It’s not uncommon for high-profile CEOs to avoid earnings calls. Jeff Bezos (now retired), for instance, rarely spoke on Amazon’s quarterly calls. He left the company’s chief financial officer in charge of those meetings.
Financially, Tesla is in a really good place right now. In the second quarter, the company posted $1.4 billion in GAAP net income, an all-time high and a tenfold growth from a year ago. Revenue from EV sales came in at $10.21 billion for the quarter. Only 3.5 percent of total revenue came from sales of regulatory credits—a positive sign that Tesla is growing independent of government subsidies.
However, there is still plenty of valuable information that Tesla investors need from the CEO. On his last call on Monday, Musk addressed Tesla’s supply chain challenges, including a global chip shortage, timelines of Tesla Semi and Cybertruck, and controversies around Tesla’s hyped “Full Self-Driving” service package, which struggles to live up to its name.

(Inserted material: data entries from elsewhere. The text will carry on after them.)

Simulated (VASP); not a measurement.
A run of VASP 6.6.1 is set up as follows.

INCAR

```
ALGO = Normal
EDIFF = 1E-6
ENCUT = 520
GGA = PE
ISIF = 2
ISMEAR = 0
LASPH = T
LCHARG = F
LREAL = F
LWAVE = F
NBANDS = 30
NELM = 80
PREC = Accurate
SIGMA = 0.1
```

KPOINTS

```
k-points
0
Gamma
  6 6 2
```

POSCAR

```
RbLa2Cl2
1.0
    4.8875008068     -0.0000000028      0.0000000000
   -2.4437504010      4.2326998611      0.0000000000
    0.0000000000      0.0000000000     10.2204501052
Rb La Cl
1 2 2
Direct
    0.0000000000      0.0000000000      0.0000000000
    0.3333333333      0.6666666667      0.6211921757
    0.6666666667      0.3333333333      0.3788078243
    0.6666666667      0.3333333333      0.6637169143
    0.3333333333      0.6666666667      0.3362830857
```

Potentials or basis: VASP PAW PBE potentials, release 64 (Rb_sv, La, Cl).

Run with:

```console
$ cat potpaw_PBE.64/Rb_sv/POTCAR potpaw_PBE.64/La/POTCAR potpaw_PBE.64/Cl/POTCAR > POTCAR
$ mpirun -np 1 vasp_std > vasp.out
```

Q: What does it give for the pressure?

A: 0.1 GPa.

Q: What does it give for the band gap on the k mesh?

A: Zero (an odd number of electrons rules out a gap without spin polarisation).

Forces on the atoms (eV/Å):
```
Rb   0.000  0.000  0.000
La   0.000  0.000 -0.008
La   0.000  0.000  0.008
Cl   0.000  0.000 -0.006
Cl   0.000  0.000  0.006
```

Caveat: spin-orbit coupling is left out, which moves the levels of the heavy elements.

“We need to make full self-driving work in order for it to be a compelling value proposition. Otherwise, people are kind of betting on the future,” Musk said on Monday. “Right now, does it make sense for somebody to do an FSD subscription? I think it’s debatable. But once we have full self-driving widely deployed, then the value proposition will be clear.”
“Hopefully, Tesla can find an executive to answer tough questions and give straightforward explanations without the sideshow,” penned MarketWatch. “Many investors/fans will likely miss Musk on future earnings calls, but they will be better served without his over-reaching statements and predictions.”